Just two weeks ago, I received a lesson on the economy of words, among other things.

“Aw yeah, DIY!” I crowed to my Facebook friends—a puffed-up caption for my latest food picture-meets-personal triumph. “Here we have smoky red pepper powder. Fresh red peppers, cut into 1/2-inch strips and put in the oven at 150 F for 8 hours. Then pulverized. It smells so good.”

My older sister Margaret, in the role she was born to play, set me straight in the comments below. “So homemade paprika?” 

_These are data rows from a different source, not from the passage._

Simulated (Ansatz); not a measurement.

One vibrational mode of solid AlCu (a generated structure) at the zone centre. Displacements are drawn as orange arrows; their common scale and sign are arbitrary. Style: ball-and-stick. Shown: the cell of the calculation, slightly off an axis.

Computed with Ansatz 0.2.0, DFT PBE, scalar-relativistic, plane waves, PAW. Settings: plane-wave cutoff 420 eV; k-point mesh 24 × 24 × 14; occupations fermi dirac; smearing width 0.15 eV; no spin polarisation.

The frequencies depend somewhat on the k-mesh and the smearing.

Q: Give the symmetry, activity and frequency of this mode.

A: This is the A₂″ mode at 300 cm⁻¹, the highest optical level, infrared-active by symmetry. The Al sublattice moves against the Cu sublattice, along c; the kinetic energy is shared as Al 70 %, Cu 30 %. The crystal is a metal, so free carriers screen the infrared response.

Weeell … homemade paprika by any other name smells just as sweet. After eight hours in the oven, the dried and aromatic red peppers were borne out shriveled on the baking sheet, ugly ducklings bathed in clouds of perfume.

Once the spice grinder itself failed me, I demolished the peppers with its heavy wooden top. The shambles relinquished a deep vermilion dust, which I collected, photographed, and then stored alongside my supermarket spices, ready for service. I favor paprika on fried eggs and sprinkled over hummus.

Who knows what happy accident will befall my kitchen next? I’ll need a label maker, I reckon, to give my creations a proprietary air … and a proper name.

Homemade Paprika

Yield: 1/2 cup

Ingredients: 3 red bell peppers, stemmed and seeded

Method:

  1. Preheat oven to warm setting. On mine, the temperature was 150º F, but you should be safe anywhere below 200º F.
  2. Halve the peppers and slice into 1/2-inch pieces. Place pieces without overlap on a baking rack fitted onto a rimmed sheet.
  3. Dry in oven for 7–8 hours, until peppers are fully dehydrated and shriveled. Remove from oven and let cool slightly.
  4. On a cutting board or in a large bowl, pound the dried peppers to dust. Store the spice in an airtight container.